Orange tears in Amsterdam after World Cup loss

AMSTERDAM Mon Jul 12, 2010 8:22am IST

Netherlands fans react at an outdoor televised screening after their lost to Spain in the 2010 World Cup final soccer match, in Amsterdam July 11, 2010.  REUTERS/United Photos/Toussaint Kluiters

Netherlands fans react at an outdoor televised screening after their lost to Spain in the 2010 World Cup final soccer match, in Amsterdam July 11, 2010.

Credit: Reuters/United Photos/Toussaint Kluiters

AMSTERDAM (Reuters) - Cities, neighbourhoods and living rooms across the Netherlands fell silent on Sunday night after the national team lost to Spain in the World Cup final, shattering their dream of winning soccer's biggest tournament.

Despite wild cheering ahead of and during the game, the 1-0 loss in extra time sent some 180,000 orange-clad fans trudging away from Amsterdam's Museum Square, which had swelled into a mass of people so large that authorities said the city was literally full to capacity.

"I feel very disappointed but we didn't deserve to win. It's a shame," said Chris Schreve, 33, a marketing manager from Amsterdam who was among the dejected throng milling around the Leidseplein entertainment district after the match.

Many Dutch immediately hopped on to their bicycles to make their way home in silence. Police reported no major incidents in the half hour following the end of the game.

"Tens of thousands of fans are now moving peacefully away from the Museum Square," a police spokesman said.

Just as there were no revellers jumping with joy into the city's canals, there will be no victory cruise for the team on the historic centre's waterways, a traditional parade that many had been anticipating -- and planning -- for. There will be a tribute ceremony at Museum Square, however.

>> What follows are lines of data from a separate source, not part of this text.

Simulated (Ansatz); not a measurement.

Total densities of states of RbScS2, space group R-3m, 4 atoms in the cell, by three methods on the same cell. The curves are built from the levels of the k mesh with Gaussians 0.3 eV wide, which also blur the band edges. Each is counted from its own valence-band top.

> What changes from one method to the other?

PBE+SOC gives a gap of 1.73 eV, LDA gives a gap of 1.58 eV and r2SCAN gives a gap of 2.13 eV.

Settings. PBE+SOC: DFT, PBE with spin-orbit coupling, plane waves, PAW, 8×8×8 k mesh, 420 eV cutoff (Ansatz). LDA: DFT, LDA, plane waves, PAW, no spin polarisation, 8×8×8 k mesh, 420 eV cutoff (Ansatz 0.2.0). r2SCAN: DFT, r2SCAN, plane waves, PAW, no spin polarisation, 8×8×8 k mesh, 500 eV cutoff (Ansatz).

This year's strong performance by the Netherlands had rekindled the nation's hopes of claiming the title in their third final in the tournament's 80-year history.

Then, as now, the Dutch were widely praised for their playing style only to end up trophyless, earning them the title of the "the best team never to have won the World Cup".

Amsterdam, a city of 750,000 inhabitants, had expected up to 1 million people for a victory parade on Tuesday.